I recently picked up a small collection of test equipment that included a heavy duty switch attenuator from Alan Industries. There's no documentation to be found for it but from the labeling it is probably mil or aeronautical spec gear:

If you look closely, you can see that two of the switches are broken (the first and third from the right). But the price was right (free) and I figured it was worth trying to fix it. When I got it home, I did a simple continuity check and, as expected, it was open between the input and output.
Taking it apart was interesting. There are twelve screws on the bottom, each of the switches has two nuts, and there is that weird row of screws.

I take the twelve screws out and though I can see a seam, the bottom isn't coming off as I had hoped. So I remove the nuts on the switches, thinking maybe they are attached to the bottom plate (I know, dumb idea, anyway that's what I did). Still no joy. I look at the screws on the side, and thankfully, decide they can't be holding the base plate on so I leave them alone. One of my friends on the TEA thread suggests jimmying it apart, a prospect I don't look forward to but am resigned to trying.
So I put the unit in a vise, put a shim on the seam, tapped it and the bottom came free in my hand. That was a lot easier than I thought it would be. It was glued in place and it was my good fortune that the glue had weakened over the years:

The body is cast aluminum (I think). That row of screws? They serve as soldering points for the grounded sides of the resistor pi network at each step. I am glad I didn't muck with them.
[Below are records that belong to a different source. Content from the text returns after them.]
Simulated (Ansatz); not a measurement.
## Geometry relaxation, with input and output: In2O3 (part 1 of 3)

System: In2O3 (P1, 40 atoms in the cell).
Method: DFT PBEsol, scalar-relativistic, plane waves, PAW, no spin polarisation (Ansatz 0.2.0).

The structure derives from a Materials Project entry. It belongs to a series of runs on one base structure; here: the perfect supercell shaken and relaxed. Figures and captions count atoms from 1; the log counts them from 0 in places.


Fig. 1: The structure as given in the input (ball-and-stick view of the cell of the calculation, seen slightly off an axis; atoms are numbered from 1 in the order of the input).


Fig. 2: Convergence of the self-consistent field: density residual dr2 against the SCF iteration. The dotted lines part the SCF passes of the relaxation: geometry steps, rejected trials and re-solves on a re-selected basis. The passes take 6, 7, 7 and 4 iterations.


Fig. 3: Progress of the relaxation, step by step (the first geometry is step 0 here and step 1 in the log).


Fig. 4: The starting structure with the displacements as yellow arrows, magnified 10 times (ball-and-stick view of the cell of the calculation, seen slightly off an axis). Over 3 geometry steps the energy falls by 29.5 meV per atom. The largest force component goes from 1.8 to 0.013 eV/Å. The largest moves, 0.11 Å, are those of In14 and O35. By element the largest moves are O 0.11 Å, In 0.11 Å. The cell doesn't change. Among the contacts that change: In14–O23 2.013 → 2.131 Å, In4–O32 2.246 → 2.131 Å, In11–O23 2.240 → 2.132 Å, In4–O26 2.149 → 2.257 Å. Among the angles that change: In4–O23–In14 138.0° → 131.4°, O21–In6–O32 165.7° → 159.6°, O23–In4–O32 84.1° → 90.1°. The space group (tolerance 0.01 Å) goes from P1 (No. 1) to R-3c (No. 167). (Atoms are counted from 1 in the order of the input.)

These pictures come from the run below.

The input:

A closer look at the switch arrangement:

The photos aren't great and I will post a couple when I start the next round of work. The attenuator uses double pole double throw switches. The top poles are joined by a copper plate, the bottom poles are attached to a resistive pi network, and the middle poles attach to the switch before and after, again with copper plate. The two wire measurement from end to end was less than 0.2 ohms. The small set screws serve a solder points for the pi network. The resistors used are almost all 0.1% tolerance. The thing is built like a tank. And good news... this is a 50 ohm attenuator.

More good news... after I bridged the two broken switches, the input and output were connected. I tested it up to 100MHz and there was no discernible loss (just using an oscilloscope) from input to output with the switches in the 0dB position. I checked the resistance one step at a time on the good switches and all was as expected. The working switches all work. Another quick check demonstrated that the switched-in positions for each working stage insert the expected loss.
That means if (a) I can remove the sections with the broken switches and (b) find replacement switches and (c) the resistive networks on those two sections aren't damaged and (d) I can put it back together, I will have a pretty nice attenuator for my bench.
I think I see a way to remove the switches without damaging the networks but it is late and I will leave it until tomorrow.